Al Sharpton


Alfred Charles Sharpton Jr. is an American civil rights and social justice activist, Baptist minister, radio talk show host, and TV personality, who is also the founder of the National Action Network civil rights organization. In 2004, he was a candidate for the Democratic nomination for the U.S. presidential election. He hosts a weekday radio talk show, Keepin' It Real, which is nationally syndicated by Urban One, and he is a political analyst and weekend host for MS NOW, hosting PoliticsNation.
Sharpton is known for making various controversial and incendiary comments over his career. He has been accused of making antisemitic and racially insensitive remarks as well as inciting incidents of violence. In 1987, he was highly active in publicizing the Tawana Brawley rape hoax in the media; the allegation was later proved to be false.

Early life

Alfred Charles Sharpton Jr. was born in the Brownsville neighborhood of Brooklyn, New York City, to Ada and Alfred Charles Sharpton Sr. Sharpton has Cherokee roots. He preached his first sermon at the age of four and toured with gospel singer Mahalia Jackson.
In 1963, Sharpton's father left his wife to have a relationship with Sharpton's half-sister. Ada took a job as a maid, but her income was so low that the family qualified for welfare and had to move from middle class Hollis, Queens, to the public housing projects in the Brownsville neighborhood of Brooklyn.
Sharpton graduated from Samuel J. Tilden High School in Brooklyn, and attended Brooklyn College, dropping out after two years in 1975. In 1972, he accepted the position of youth director for the presidential campaign of Congresswoman Shirley Chisholm.
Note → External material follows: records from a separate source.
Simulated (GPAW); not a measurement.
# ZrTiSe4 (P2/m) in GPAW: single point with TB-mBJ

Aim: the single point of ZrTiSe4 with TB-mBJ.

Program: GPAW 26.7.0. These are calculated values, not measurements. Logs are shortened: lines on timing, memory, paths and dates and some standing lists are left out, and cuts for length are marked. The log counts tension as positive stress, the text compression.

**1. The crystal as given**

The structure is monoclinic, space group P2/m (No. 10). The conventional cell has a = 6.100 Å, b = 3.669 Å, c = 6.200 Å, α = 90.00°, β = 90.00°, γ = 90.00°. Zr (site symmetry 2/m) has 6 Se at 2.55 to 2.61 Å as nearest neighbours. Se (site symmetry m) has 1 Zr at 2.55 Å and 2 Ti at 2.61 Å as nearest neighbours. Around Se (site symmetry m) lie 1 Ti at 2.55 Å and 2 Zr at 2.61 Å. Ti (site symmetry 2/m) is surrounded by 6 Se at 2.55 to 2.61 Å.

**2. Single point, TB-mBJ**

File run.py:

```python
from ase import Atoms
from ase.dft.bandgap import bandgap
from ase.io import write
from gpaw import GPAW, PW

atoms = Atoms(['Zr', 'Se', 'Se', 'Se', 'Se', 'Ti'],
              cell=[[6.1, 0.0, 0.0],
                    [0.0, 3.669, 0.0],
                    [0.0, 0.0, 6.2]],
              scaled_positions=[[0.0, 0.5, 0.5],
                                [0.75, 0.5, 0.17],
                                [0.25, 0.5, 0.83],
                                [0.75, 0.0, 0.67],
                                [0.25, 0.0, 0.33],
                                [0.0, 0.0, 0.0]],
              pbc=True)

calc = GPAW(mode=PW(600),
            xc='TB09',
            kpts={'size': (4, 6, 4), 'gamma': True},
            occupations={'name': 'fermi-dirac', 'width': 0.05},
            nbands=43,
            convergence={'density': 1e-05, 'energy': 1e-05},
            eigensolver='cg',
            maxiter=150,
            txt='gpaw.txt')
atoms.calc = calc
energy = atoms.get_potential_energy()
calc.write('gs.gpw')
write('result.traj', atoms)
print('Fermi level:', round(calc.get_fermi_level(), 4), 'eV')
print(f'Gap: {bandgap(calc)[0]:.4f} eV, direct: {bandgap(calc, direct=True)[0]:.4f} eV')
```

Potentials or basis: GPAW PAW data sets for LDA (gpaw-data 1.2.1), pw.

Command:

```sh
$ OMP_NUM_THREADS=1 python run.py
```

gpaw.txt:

Time as James Brown tour manager and impact

Between 1973 and 1980 Sharpton served as James Brown's tour manager. Through this position, he would gain more prominence, and would even make nationally televised appearance with Brown on an episode of Soul Train in 1974. Brown is acknowledged to have been a major mentor to Sharpton, with the FBI even describing Sharpton as a "protege of Brown" during Sharpton's time as an FBI informant. In an interview with The Guardian in December 2022, Sharpton stated it was in fact Brown who motivated him "to do extraordinary things to get attention.” Brown had profound impact on Sharpton, and was even acknowledged to have challenged Sharpton to join him in meeting with U.S. President Ronald Reagan in 1981 to push for a national Martin Luther King Day holiday.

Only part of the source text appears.